11248 *
Let n be a positive integer, and let f be a continuous real-valued function on [0,1] with the property that
INT(x from 0 to 1: x ^{k}f(x) dx) = 1 for k=0,1,...,n-1.
Prove that INT(x from 0 to 1: f(x)^{2} dx) is at least n^{2}.
*

__Solution:__

Using that for any reals c_{0}, c_{1}, ... , c_{n-1},
INT(x from 0 to 1: (f(x)-SUM(k from 0 to n-1: c_{k}x^{k}))^{2} dx) is at least 0,
we derive:

INT(x from 0 to 1: f(x)^{2} dx) is at least

c_{0}(2 - c_{0}/1 - c_{1}/2 - c_{2}/3 - c_{3}/4 - ... - c_{n-1}/n) +

c_{1}(2 - c_{0}/2 - c_{1}/3 - c_{2}/4 - c_{3}/5 - ... - c_{n-1}/(n+1)) +

c_{2}(2 - c_{0}/3 - c_{1}/4 - c_{2}/5 - c_{3}/6 - ... - c_{n-1}/(n+2)) +

... +

c_{n-1}(2-c_{0}/n-c_{1}/(n+1)-c_{2}/(n+2)-c_{3}/(n+3)-...-c_{n-1}/(2n-1)).

To maximize this sum, we set the partial derivatives equal to 0. This amounts to setting the n expressions between brackets
equal to 1.

We calculate c_{0}, c_{1}, ... , c_{n-1}, using the inverse of the well-known matrix
with coefficients 1/(i+j-1). Then the sum turns out to be equal to n^{2}.

11249 *
A node-labeled rooted tree is a tree such that any parent with label p has p+1 children, labeled 1,2,..,p+1, and such that the
root vertex (generation 0) has label 1. Find the population of generation n.
*

__Solution:__

Let g^{(k)}(m) be the number of labels m of generation k.

Initialize
g^{(k)}(0):=0 for all k, g^{(0)}(1):=1. Furthermore use the following recurrence relation:

For k=1,2,3,... successively, for m from 1 to k+1, calculate g^{(k)}(m):=SUM(p from m-1 to k: g^{(k-1)}(p)).

Clearly the population g^{(n)}_{total} of generation n is g^{(n+1)}(1)=g^{(n+1)}(2).

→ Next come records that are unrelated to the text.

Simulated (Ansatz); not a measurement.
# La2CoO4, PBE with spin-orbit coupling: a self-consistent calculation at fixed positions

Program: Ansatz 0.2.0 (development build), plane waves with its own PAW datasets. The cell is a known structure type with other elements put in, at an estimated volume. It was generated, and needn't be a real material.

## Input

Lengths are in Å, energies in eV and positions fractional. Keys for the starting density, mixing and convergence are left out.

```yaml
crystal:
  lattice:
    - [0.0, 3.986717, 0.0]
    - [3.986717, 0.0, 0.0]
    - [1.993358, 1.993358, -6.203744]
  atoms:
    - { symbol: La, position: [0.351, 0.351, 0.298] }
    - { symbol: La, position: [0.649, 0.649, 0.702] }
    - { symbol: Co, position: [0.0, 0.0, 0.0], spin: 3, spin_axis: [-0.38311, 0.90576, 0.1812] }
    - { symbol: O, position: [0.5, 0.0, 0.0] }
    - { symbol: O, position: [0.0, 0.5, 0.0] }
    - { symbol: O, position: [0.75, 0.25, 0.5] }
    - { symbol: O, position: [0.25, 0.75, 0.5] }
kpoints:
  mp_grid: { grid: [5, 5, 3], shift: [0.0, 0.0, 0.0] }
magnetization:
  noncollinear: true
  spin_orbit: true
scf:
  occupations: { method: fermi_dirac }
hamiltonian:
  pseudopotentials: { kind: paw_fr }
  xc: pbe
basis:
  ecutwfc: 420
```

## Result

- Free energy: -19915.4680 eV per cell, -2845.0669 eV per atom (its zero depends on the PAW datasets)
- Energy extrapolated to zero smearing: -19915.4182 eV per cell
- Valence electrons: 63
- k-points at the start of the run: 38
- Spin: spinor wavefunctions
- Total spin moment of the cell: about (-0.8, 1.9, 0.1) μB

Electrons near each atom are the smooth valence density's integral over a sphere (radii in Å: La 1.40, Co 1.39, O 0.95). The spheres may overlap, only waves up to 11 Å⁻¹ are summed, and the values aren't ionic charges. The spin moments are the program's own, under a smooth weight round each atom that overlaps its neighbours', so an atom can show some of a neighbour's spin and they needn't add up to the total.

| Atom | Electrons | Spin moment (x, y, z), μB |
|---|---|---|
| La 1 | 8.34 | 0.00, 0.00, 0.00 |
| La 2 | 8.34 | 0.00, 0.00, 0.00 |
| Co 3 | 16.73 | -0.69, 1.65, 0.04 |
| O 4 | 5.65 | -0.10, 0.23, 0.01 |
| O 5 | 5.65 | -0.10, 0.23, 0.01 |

I did the calculations for k from 1 to 10, using a triangular matrix schedule (g^{(k)}(m)). I found

g^{(n)}_{total}=1,2,5,14,42,132,429,1430,4862,16800 for n=1,2,..,10.

Furthermore, looking at the matrix elements, I discovered an easier calculation scheme:

Initialize g^{(k)}(0):=0 and g^{(k)}(k+1):=1 for k=0,1,2,3,...

For k=1,2,3,... successively, for m:=k downto 1, calculate
g^{(k)}(m):=g^{(k)}(m+1)+g^{(k-1)}(m-1).

This reminds us of the Pascal triangle. But why should we express the results
g^{(n)}_{total} in binomial coefficients, if our triangle is as easy as Pascal's?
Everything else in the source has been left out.